(Reuters) -Cash-strapped British electric vehicle startup Arrival SA said on Monday it would terminate plans to merge with special purpose acquisition company (SPAC) Kensington Capital Acquisition Corp V.

Arrival, whose shares fell more than 2% in extended trading, had said in April it would merge with Kensington Capital Acquisition Corp V to raise cash.

The blank-check firm did not immediately respond to a request for comment.

The news follows another EV startup, Lordstown Motors, filing for bankruptcy protection nearly a week ago.

Arrival had in April bet that the second reverse merger would release $283 million of cash held in trust before redemptions. In early 2021, the company had merged with CIIG Merger Corp.

EV firms have been experiencing dwindling cash reserves over the past few months on high costs related to production ramp-ups and soaring inflation.
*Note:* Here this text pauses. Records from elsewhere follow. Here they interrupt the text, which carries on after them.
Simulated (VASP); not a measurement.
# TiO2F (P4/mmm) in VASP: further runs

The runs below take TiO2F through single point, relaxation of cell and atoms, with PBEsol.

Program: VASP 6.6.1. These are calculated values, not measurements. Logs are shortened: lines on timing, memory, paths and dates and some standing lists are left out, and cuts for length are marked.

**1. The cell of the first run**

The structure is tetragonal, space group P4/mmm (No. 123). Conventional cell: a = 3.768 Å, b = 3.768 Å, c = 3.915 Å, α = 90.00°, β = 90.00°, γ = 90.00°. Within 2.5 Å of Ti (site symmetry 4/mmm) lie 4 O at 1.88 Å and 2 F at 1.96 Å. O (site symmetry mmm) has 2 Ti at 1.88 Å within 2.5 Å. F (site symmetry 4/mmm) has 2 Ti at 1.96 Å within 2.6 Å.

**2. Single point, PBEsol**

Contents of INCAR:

The EV startup in May reported a 37% slump in cash and cash equivalent at the end of the first three months of the year, from the preceding quarter.

The startup warned in November it would run out of cash before the end of 2023. The company has cut staff almost 75% to 750 employees in a bid to conserve cash.

Arrival said in May it aimed to begin producing its medium-duty XL Van at a “microfactory” in Charlotte, North Carolina, by late 2024.

The company’s early investor United Parcel Service is still an anchor customer and it has ordered up to 10,000 vans.

Arrival has so far made three prototypes of its smaller L Van at its Bicester plant in the United Kingdom, which are being road-tested to aid development of the larger, more expensive model.

In May, the company said it expects to report one or more material weakness in internal control over financial reporting.